It is clear that MI5 were not looking for anything, simply amassing information. And of course they never found anything. There are no dead-letter drops or secret rendezvous with heavily built Russians. In fact they showed a curious lack of interest in Swingler's visits to either Czechoslovakia in 1953 or Romania in 1954. Swingler knew he was being followed in the early months of the War, when the Communist Party was following the Comintern's 'Imperialist War' thesis and preparing for illegality. And as a well-known Communist he was not surprised to find so many doors closed to him after the War. But he can never have suspected the scale of the secret operation mobilised against him, its thoroughness or its relentlessness.
For example, in 1940 MI5 placed a mole among Swingler's circle. 'Conquest' was a Party member, who reported directly to Roger Hollis about Swingler's involvement in the People's Convention, specifically the Committee for Arts and Entertainment. In the mid-1950s they had another 'reliable source' known as 'F.4' who obtained a list of members of the CP Writers Group 'in very delicate circumstances'. The same source reported on Artists for Peace meetings in early 1956 ('the usual waffle about demonstrating the positive aspects of peace').
When Swingler was called up in September 1941 he was placed under 'special observation' in order 'to see whether he is making any attempts to engage in subversive propaganda or activities'. This required monthly reports ('Is he known to hold Communist, Fascist, Nazi or I.R.A. views?') from his increasingly exasperated CO. On one occasion he reported to the security services, 'This man is well educated, and is of a high standard of intelligence. He was selected early in his training as the “Senior Soldier” of the squad, and has come up to expectations. He takes a keen interest in current affairs, and while admitting that his views are “Republican” his conduct has never called for any adverse criticism.' A few months later, however, he was obliged to report that 'during the monthly reading of the Army Act, Secs. 4-44, and subsequent discussion [Swingler] wanted to know why communism and not fascism was connected with sedition'. In October 1942, the security services placed an embargo on Swingler applying for a commission 'until such a time as we are fully satisfied regarding his loyalty'. In 1944 Swingler applied to join the Intelligence Corps. Despite another glowing report from his CO, his application was blocked by MI5.

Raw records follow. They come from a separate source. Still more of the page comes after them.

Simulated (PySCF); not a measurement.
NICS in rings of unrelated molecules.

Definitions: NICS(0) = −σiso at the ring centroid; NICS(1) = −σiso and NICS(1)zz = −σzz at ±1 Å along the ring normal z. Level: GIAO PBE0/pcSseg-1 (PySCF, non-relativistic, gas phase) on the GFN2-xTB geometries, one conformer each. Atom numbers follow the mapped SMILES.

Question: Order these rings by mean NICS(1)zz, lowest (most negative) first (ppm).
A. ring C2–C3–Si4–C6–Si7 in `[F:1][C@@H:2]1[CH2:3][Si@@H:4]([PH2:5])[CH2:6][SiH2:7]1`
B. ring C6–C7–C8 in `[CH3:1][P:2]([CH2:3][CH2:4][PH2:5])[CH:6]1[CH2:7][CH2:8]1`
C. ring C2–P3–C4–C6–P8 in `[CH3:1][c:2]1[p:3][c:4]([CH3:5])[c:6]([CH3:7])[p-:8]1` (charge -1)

In 1948 Swingler applied for a staff job at the BBC, writing scripts for the European Productions Department. The chairman of the Appointments Board recommended that they employ him:
'I can only say that Swingler entirely convinced the Board of his present personal integrity… He seemed to us to be a completely honest man without any desire to hide anything about his political past. On other counts he struck us as being extremely well-qualified for this particular post, more especially as he had for some time been contributing successful scripts to European productions as a free-lance.'
The week before the interview, however, the BBC were sent a brief note from a Major Badham reminding the BBC that Swingler 'has continued to be a Party member and has been active as a lecturer and propagandist in the Communist cause'. Swingler did not get the job. And his career as a free-lance script-writer was over. Although he tried submitting scripts under pseudonym, they were rejected. On one occasion two rejected stories did the rounds of BBC producers accompanied by an internal memo explaining that 'John Arkwright' was really Randall Swingler. A script about clowning was rejected by both the Home Service and the Third Programme, despite support from Constant Lambert, who wanted to write the music for it. A suggestion by the Talks Department that Swingler might be used as a poetry reader was turned down without explanation.
In 1949 Swingler and Christian Darnton submitted an opera, 'Fantasy Fair' to the Arts Council's opera competition/commission. Although the judges never saw either the score or the libretto, it was rejected. In 1951 the adult education courses Swingler taught for London University were 'investigated' and closed down. Neither incident is mentioned in Swingler's MI5 files, suggesting that by then British cultural institutions understood their Cold War responsibilities. For these were the years in which prominent Communists were expelled from British cultural life. The TLS used a review of Jack Lindsay's Byzantium into Europe to call for the banning of Communists from the universities; Thomas Russell was sacked as managing director of the London Philharmonic Orchestra; the actor Alex McCrindle was sacked from the cast of the radio-show Dick Barton; the poet and folk-song collector Hamish Henderson (who had personally accepted the surrender of Italy from Marshal Graziani) was expelled from Italy where he was working on a translation of Gramsci's prison letters; by the early 1950s Montagu Slater (who had written the libretto for Britten's Peter Grimes) was obliged to write under pseudonym. Swingler did not publish anything after 1950.
Compared to the treatment of the Hollywood Ten or Zhdanov's attacks on Ahmatova and Zoschenko, all this may seem harmless enough. But these were the years in which the security services were allowed to define what and who was in 'the national interest', and what and who represented a threat to 'national security'. The British State was conceded powers to determine the limits of public debate and the extent of participation in that debate. The road to Guantanamo Bay may be said to have begun in the late 1940s, with the systematic removal of Communists, first from public life and then from public memory. The security services ensured the first, British cultural institutions the second.
By the early 1960s Randall Swingler was already air-brushed out of the picture, unemployed and unemployable, unpublished and unpublishable, occasionally reviewing for the TLS (which in those days was anonymous) and working as a farm-labourer in deepest Essex:
The little distant voices of the evening Get lost under the huge impassive movement Of continent and cloud, or the seamless blue Of a disinterested sky. Climatic armies taking up position To launch tomorrow's weather have no time For the individual griefs, the frightened child, The just discovered lovers parted forever. Terror, defiance, scorn or simple longing Under historic night are the rabbit's scream The bull's incarcerated groan, the bird's whisper, Each lonely creature moaning in its sleep. Stay quiet, and exercise what love you may To infiltrate the stirring soil, or knit The roots of some few grasses. Do not look For anything but anger from the sky.